I need to read RoleStatus.csv file , that's being rolled over every day.
The first line of file is always empty.
Lines 2-5 have some info about file and results.
Line 6 is a Header
I need to skip the first 6 lines and read this file starting from line 7. I was using the HEADER_FIELD_LINE_NUMBER = 6 in props.conf to accomplish that.
Also, in the majority of cases, the ONLY difference between the current version and the previous version of RoleStatus.csv is the date and time, so Splunk doesn't read the current version because it thinks it already read it previously
Current version of RoleStatus.csv
1. 2. Report : Role Status 3. Date : 11/13/2018 5:10:00 PM 4. Number of query results returned : 3 5. User : Service 6. Entity Health Current server Servers Version Status Maintenance 7. Taipei xx.xx.xxx.xx5 (Security Center Federation™) Online HOST1 HOST1 5.7.809.45 Started 8. SATDR xx.xx.xxx.xx6 (Security Center Federation) Online HOST1 HOST1 5.7.809.45 Started 9. Austinxx.xx.xxx.xx6 (Security Center Federation™ Online HOST1 HOST1 5.7.809.45 Started
The previous version of RoleStatus.csv (file is not ingested into the Splunk)
1. 2. Report : Role Status 3. Date : 11/13/2018 11:10:00 AM 4. Number of query results returned : 3 5. User : Service 6. Entity Health Current server Servers Version Status Maintenance 7. Taipei xx.xx.xxx.xx5 (Security Center Federation™) Online HOST1 HOST1 5.7.809.45 Started 8. SATDR xx.xx.xxx.xx6 (Security Center Federation) Online HOST1 HOST1 5.7.809.45 Started 9. Austinxx.xx.xxx.xx6 (Security Center Federation™ Online HOST1 HOST1 5.7.809.45 Started
[monitor://d:\logs\RoleStatus.csv] disabled = false index = gp sourcetype = gp_rolestatus
DATETIME_CONFIG = CURRENT HEADER_FIELD_LINE_NUMBER = 6 INDEXED_EXTRACTIONS = csv KV_MODE = none MAX_DAYS_AGO = 10951 NO_BINARY_CHECK = true SHOULD_LINEMERGE = false category = Structured description = Comma-separated value format. Set header and other settings in "Delimited Settings" disabled = false pulldown_type = true
Any advices how to accomplish the following: to skip first 6 lines, recognize 6th line as a header and re-read the file if only change is Date and/or Time on the second line?
Thank you in advance
By default Splunk uses the first 256 bytes to calculate a crc hash which is used to detect whether a file is new or not. The behavior you are experiencing sounds like splunk doesn't take that from the actual start of the file when you configure it to ignore the first few lines - like you do with the
HEADER_FIELD_LINE_NUMBER = 6 - but only calculates the crc over the 256 bytes starting at the header line?
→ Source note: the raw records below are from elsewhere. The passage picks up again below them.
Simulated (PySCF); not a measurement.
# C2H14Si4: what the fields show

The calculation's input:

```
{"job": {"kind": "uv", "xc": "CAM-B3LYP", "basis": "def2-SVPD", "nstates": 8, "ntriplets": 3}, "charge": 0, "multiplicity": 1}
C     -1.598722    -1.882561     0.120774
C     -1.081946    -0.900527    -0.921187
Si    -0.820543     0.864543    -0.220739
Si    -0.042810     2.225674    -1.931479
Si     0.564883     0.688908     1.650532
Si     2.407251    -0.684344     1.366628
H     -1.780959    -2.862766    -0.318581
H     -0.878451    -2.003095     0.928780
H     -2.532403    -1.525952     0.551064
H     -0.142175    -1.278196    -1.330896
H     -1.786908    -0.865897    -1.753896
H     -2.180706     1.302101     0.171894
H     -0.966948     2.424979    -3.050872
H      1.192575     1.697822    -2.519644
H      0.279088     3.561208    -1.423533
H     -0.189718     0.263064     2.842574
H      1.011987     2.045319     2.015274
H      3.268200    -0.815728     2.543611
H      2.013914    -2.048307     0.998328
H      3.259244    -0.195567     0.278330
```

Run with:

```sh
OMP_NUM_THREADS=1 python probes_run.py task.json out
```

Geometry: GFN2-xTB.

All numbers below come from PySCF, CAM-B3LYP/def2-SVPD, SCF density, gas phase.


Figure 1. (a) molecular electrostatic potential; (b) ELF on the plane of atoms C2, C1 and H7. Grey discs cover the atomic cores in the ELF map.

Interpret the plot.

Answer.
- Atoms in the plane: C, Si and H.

Because looking at your sample data, that timestamp should fall well withing the first 256 bytes I would say.
Do you have any control over the filename of the log? Can you configure the system generating the log such that it includes the timestamp into the filename? Then you could use
crcSalt = <SOURCE> in inputs.conf to make Splunk take the filename into account for detecting new files.
That, or raise a case with Splunk support to check whether my suspicion is correct and whether or not that is a bug or intended behavior (and if so: how to deal with it).
@FrankVl , wanted to add timestamp to the name of the file as a last resort because the user will need to setup some kind of process to clean the data and due to different reasons they want to explore other ways first.
Thank you for you suggestion!
If this file is generated periodically in one go (so not continuously being written to), you could look at using a batch input rather than file monitor, such that Splunk removes the file after processing.